Chief supply chain officers (CSCOs) face increased pressure to transform their operating models, while the adoption of AI-powered supply chain orchestration technologies is constrained by multiple latent challenges, according to Gartner.
Gartner surveyed 140 senior supply chain leaders on their AI strategies in November, 2025. The data showed that only 17% of supply chain organizations are pursuing immediate transformational redesign of their processes and workflows, while 83% are either applying AI incrementally to specific use cases or gradually scaling it into integrated processes.
Even as growing geopolitical volatility fuels new disruptions and drives interest in the potential of AI-orchestrated supply chains, most organizations need to continue taking an incremental approach, as gaps in data readiness, the need for employee upskilling, and fragmented vendor landscapes constrain progress on technology deployment and adoption in the near term.
“Persistent volatility is driving interest in evaluating AI‑orchestrated capabilities, but investment remains constrained by foundational readiness,” says Caleb Thomson, senior director analyst in Gartner’s Supply Chain practice.
“Even among leading supply chain organizations that have demonstrated success with performance gains and ROI on their AI investments, few have truly embedded AI into their core operations.”
Current challenges for AI-powered orchestration
Unlike traditional planning and execution tools, AI-powered orchestration promises to continuously monitor network events and simulate response scenarios. This enables rapid human-to-AI collaboration for critical, time-bound decisions.
These results promise to help CSCOs better anticipate and respond to future supply chain disruptions and mitigate their impacts through centralised, end-to-end network-wide visibility, cross functional analytics, and increasingly agentic automation.
Thomson highlights the following challenges to wider market adoption:
- Fragmented vendor landscape: Supply chain orchestration is built across multiple planning, visibility and analytics tools, and not delivered today through a single “one‑stop” vendor platform.
- Data gaps constrain adaptability: Orchestration depends on data quality, yet many organizations struggle with foundational master data alignment that technology alone cannot fix.
- Inconsistent partner data: Data quality challenges extend across the supply network, as information from trading partners can often be incomplete or unreliable.
- Human expertise remains essential: Achieving greater decision autonomy requires sustained upskilling and gradual adoption, with AI augmenting – not replacing – human judgment.

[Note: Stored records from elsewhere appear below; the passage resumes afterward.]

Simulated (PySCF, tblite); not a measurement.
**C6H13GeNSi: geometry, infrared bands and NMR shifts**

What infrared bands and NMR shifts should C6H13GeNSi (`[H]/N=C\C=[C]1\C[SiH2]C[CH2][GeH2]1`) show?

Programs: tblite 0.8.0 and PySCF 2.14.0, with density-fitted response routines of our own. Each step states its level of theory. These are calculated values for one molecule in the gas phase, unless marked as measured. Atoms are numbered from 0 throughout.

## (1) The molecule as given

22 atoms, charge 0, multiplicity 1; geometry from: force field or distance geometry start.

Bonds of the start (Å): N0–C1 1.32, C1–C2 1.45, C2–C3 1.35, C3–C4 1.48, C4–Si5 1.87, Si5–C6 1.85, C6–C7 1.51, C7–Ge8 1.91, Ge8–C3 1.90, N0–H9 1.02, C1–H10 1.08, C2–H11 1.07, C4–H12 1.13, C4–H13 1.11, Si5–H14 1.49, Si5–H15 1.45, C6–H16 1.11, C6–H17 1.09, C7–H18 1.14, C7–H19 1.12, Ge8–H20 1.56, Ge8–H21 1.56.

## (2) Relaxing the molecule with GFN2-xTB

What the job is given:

- Process maturity is foundational: Clear processes, aligned roles and standardized data models are critical to enabling orchestration and effective decision governance.
“Today’s technical and organizational feasibility challenges should not be reasons to delay pursuing the underlying capabilities needed for AI-powered supply chain orchestration,” says Thomson.
“Gartner research shows that the business value will be transformative, as it lays the groundwork for future agentic orchestration across the end-to-end supply chain network.”